The changing cloud landscape: From observability to optimization

Over the last few years, cloud computing has grown more expensive than ever. Initially drawn to the promise of cutting costs on infrastructure spend, companies far and wide flocked to behemoths like AWS and Google Cloud to host their services. Technical teams were told this would reduce engineering costs and increase developer productivity, and in some cases it did.

Fundamental shifts in AI/ML were made possible by the ability to batch jobs and run them in parallel in the cloud. This reduced the amount of time it took to train certain types of models and led to faster innovation cycles. Another example was the shift in how software is actually architected: from monolithic applications running on VMs to a microservices and container-based infrastructure paradigm.

Yet, while the adoption of the cloud fundamentally changed how we build, manage and run technology products, it also led to an unforeseen consequence: runaway cloud costs.

Total enterprise spend in billions.

Total enterprise spend in billions. Numbers are approximated based on data from Synergy Research Group. Image Credits: Chelsea Goddard

While the promise of spending less spurred companies to migrate services to the cloud, many teams didn’t know how to do this efficiently and, by extension, cost-effectively. This created the first up-front investment opportunity we have seen behind the recent surge in venture funding to cloud observability platforms like Chronosphere ($255 million), Observe ($70 million) and Cribl ($150 million).
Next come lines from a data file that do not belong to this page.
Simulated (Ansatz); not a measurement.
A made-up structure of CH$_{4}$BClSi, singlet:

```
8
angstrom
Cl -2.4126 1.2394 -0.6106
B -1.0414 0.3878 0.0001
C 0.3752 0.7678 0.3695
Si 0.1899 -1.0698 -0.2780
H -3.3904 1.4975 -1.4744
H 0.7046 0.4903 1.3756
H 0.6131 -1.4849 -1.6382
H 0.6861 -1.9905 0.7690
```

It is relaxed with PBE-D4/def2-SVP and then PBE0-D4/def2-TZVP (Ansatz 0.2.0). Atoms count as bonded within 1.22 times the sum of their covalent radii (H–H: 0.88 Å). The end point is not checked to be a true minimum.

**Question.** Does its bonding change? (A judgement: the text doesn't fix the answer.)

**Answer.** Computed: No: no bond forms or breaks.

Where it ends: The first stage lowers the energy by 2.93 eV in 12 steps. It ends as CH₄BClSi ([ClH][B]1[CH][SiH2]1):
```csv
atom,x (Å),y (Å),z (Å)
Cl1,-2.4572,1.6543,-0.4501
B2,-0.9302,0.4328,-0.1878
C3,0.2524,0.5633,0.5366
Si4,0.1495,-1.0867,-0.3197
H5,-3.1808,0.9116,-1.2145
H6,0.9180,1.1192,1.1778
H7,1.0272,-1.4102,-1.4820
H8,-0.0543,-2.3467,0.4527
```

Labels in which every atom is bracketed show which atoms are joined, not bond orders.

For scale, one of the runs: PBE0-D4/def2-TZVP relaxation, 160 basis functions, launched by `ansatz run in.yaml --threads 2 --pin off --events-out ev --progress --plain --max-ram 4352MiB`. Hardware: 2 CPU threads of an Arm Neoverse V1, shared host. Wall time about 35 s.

The basic thesis here is simple: If we provide visibility into what services cost, we can help teams reduce their spend. We can liken this to the age-old adage that goes something like, “You cannot change what you cannot see.” This has also been the primary driver for larger companies acquiring smaller observability players: to reduce the risk of churn by baiting customers with additional observability features, then increase their average contract value (ACV).

Sample of cloud observability funding landscape

Sample of cloud observability funding landscape. See data here. Image Credits: Chelsea Goddard

The current market bodes well for observability product offerings. According to Flexera’s State of the Cloud Report, “roughly 77% of IT professionals with more than $2 million in cloud costs said they were surprised by how much they spent [on cloud costs].” We have also read that “70% of companies using the cloud plan to increase their budgets in the [near] future.”

The opportunity for venture-backed startups is clear, with strong demand, increasing competition and chances of a billion-dollar exit. However, it also implies the byproduct of having too many tools to choose from: analysis paralysis.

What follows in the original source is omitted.